Arts and Entertainment

DJs, drones and the sounds of data featured at 2016 Polar Day on March 22

Polar Day is an annual event featuring performances, lectures and other activities celebrating the natural and cultural value of the world’s polar regions. Pictured is a musk ox, one of the many animals living in the polar regions. Credit: Eric Post / Penn State. All Rights Reserved.

The weather may be warming with spring on the horizon, but ice will be center stage at Penn State’s annual Polar Day on March 22, 2016 on the University Park campus. The annual event features performances, lectures and other events celebrating the natural and cultural value of the world’s polar regions. Polar Day 2016 events will include a multimedia performance by DJ Spooky, demonstrations of remotely operated vehicles and drones, and talks on data sonification, wildlife photography and untold stories of a North Pole expedition quest. Polar Day is sponsored by Penn State’s Polar Center. All events are free and open to the public.

Paul Miller, also known as DJ Spooky, will keynote the day’s events with a multimedia performance, co-sponsored by the Center for the Performing Arts, “Of Water and Ice,” at noon in the HUB-Robeson Center’s Freeman Auditorium. A musician, composer and author who was named an Emerging Explorer by National Geographic, DJ Spooky is a sonic artist who hears music in almost everything—from visual forms and economic theory to the great outdoors. He juxtaposes images with live and recorded hip-hop, electronic and minimalist music to create a unique experience.

After traveling to Antarctica to shoot a film and create an acoustic portrait of the rapidly changing continent, DJ Spooky published “The Book of Ice” and a music album, “Of Water and Ice.” DJ Spooky has previously collaborated with Metallica, Chuck D, Steve Reich, Yoko Ono and other musicians. His work has appeared in the Whitney Museum of American Art, the Venice Biennial for Architecture, Pittsburgh’s Andy Warhol Museum and other museums and galleries worldwide.

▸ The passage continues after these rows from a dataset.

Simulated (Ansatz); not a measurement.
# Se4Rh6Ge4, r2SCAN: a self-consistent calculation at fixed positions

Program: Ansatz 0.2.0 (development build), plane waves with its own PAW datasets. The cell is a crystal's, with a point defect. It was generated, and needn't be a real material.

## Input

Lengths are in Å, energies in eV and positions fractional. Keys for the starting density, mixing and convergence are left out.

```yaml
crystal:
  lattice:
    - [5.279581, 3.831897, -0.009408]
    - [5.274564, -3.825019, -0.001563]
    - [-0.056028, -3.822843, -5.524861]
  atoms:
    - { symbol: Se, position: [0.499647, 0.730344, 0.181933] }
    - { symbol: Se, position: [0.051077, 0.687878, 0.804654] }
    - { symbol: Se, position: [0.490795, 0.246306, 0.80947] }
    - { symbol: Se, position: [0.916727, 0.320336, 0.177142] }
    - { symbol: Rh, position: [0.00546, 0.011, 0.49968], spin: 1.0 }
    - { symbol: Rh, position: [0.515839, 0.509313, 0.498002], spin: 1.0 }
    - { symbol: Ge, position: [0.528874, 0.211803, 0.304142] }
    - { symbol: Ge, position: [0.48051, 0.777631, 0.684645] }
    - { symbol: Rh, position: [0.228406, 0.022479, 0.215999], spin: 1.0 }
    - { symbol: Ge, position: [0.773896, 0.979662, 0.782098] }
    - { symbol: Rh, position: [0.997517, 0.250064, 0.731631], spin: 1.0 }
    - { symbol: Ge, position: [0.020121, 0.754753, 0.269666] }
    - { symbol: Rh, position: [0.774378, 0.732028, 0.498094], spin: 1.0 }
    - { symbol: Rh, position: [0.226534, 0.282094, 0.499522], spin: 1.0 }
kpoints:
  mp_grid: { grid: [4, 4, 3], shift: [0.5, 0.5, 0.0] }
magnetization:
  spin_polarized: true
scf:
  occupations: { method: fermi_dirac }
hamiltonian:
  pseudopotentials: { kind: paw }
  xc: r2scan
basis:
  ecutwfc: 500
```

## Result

At 1:10 p.m. in the Freeman Auditorium, Suzi Eszterhas, an award-winning wildlife photographer based in California, will discuss her works. Best known for her work documenting family life on the African savanna, Eszterhas has undertaken commissions and led instructional photography tours and workshops everywhere from Antarctica to the Arctic and Alaska to Montana. Her photographs have been published in books, magazines and newspapers all over the world. From 2:00 p.m. to 2:30 p.m., Eszterhas will sign books from her “Eye on the Wild” series of children's books, which follow the lives of baby animals from birth to adulthood as they grow up in the wild.

At 2:35 p.m. in the Freeman Auditorium, Dr. Mark Ballora, associate professor of music at Penn State, will showcase data sonification, or the transformation of data into sound. Ballora’s presentation will focus on the music of migration and phenology and will include muskox and caribou migration, and cycles of plant growth.

The day’s events will conclude at 3:05 p.m. in Freeman Auditorium with a presentation by Susan Kaplan, professor of anthropology at Bowdoin College and director of Bowdoin College’s Peary-MacMillan Arctic Museum and Arctic Studies Center. Kaplan will discuss untold stories of Robert Peary’s North Pole expedition quest. Peary is believed to be one of the first explorers to reach the North Pole.

The day’s activities also include two demonstrations, available by appointment only. Buzz Scott, president and founder of OceansWide, will let visitors try out an underwater remotely operated vehicle (ROV) in the McCoy Natatorium. In the Forest Resource Building, Doug Miller, professor of geography, will show off drones that are used to capture imagery of the North and South poles. Due to overwhelming early demand, tickets for both the remotely operated vehicle and drone demonstrations are no longer available.

About the Polar Center:

The Polar Center provides a platform for Penn State's world-renowned faculty in life, physical and social sciences to communicate to the broader public the unique beauty and increasingly urgent scientific and cultural value of the Arctic and Antarctic. The Polar Center is a partnership between the Penn State Institutes of Energy and the Environment, the Eberly College of Science, the College of Earth and Mineral Sciences and the Huck Institutes of the Life Sciences.